NAAFA’s Impact on the 2023 Impact Conference
By Tigress Osborn, NAAFA Board Chair
The IMPACT Conference is the largest annual conference in the USA focused on engaging college students in service, advocacy, and social action. This year, hundreds of students from 40 states gathered in Massachusetts at UMass Amherst to engage in workshops and other learning opportunities about issues ranging from environmentalism to racial justice to ethical leadership. This year, for the first time in their 30-year history, IMPACT also included a workshop on fat liberation.
NAAFA was introduced to IMPACT by Amy Rios-Richardson. Amy is a former leader of Fat Girls Hiking and has written for the NAAFA Community Voices Blog about the intersections of fat identity and Asian-American heritage. She is now part of the IMPACT staff as a co-coordinator of the conference.
I traveled with our Advocacy Chair, Tegan Lecheler, to snowy Western Mass in February to represent NAAFA. At the daily opportunities fair, Tegan and I were able to engage students and administrators in small group and one-on-one conversations about NAAFA’s work, upcoming legislative advocacy opportunities in Massachusetts and elsewhere, and the recently launched Campaign for Size Freedom. We informed conference participants about the new Size Freedom Fellowship at FLARE and invited everyone to sign the Campaign petition. (You can sign the petition, too!) We also invited everyone to write a message of support for fat rights (see image).

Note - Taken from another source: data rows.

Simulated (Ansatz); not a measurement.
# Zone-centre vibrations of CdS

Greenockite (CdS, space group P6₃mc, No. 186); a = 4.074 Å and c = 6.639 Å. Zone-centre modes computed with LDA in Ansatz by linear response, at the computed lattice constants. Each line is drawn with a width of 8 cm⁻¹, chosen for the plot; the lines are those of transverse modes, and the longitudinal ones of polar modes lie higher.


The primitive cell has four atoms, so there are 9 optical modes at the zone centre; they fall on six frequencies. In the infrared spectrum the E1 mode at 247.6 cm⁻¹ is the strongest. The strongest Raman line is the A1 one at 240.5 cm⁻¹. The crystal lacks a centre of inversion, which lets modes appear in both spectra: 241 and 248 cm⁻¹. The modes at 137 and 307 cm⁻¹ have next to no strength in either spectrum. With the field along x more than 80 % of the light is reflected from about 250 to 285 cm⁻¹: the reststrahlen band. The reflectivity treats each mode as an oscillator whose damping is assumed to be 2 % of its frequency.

Tegan and I also presented a workshop: “If You Care About Social Justice, Support Fat Liberation!” Because it was the first time this topic has ever been offered at the conference, we had no idea what our reception would be. We arrived at our workshop room and were pleasantly surprised to discover it so packed that we had to get more chairs from a storage closet! The group was highly interested and engaged. We started with a bit of NAAFA and fat rights history. Then we discussed the disproportionate impact of anti-fatness on Black and Brown communities, and students worked in small groups to outline ways anti-fatness creates additional barriers and challenges within various categories of social (in)justice. We ended by discussing ways to make the world more inclusive and accessible for fat people. Students committed to one action they would do soon to fight anti-fatness in themselves, with their peers, and in their greater communities.
We were thrilled to learn from the conference planners that our workshop received perfect 5 out of 5 ratings in all evaluation categories. We’re even more thrilled that the students left with plans ranging from directly discussing fat inclusion with loved ones to creating fat inclusive urban planning projects as part of their studies. We can’t wait to see the ripple effects bringing fat liberation ideals and practices to this important annual gathering. We hope this is the beginning of a long and IMPACTful relationship!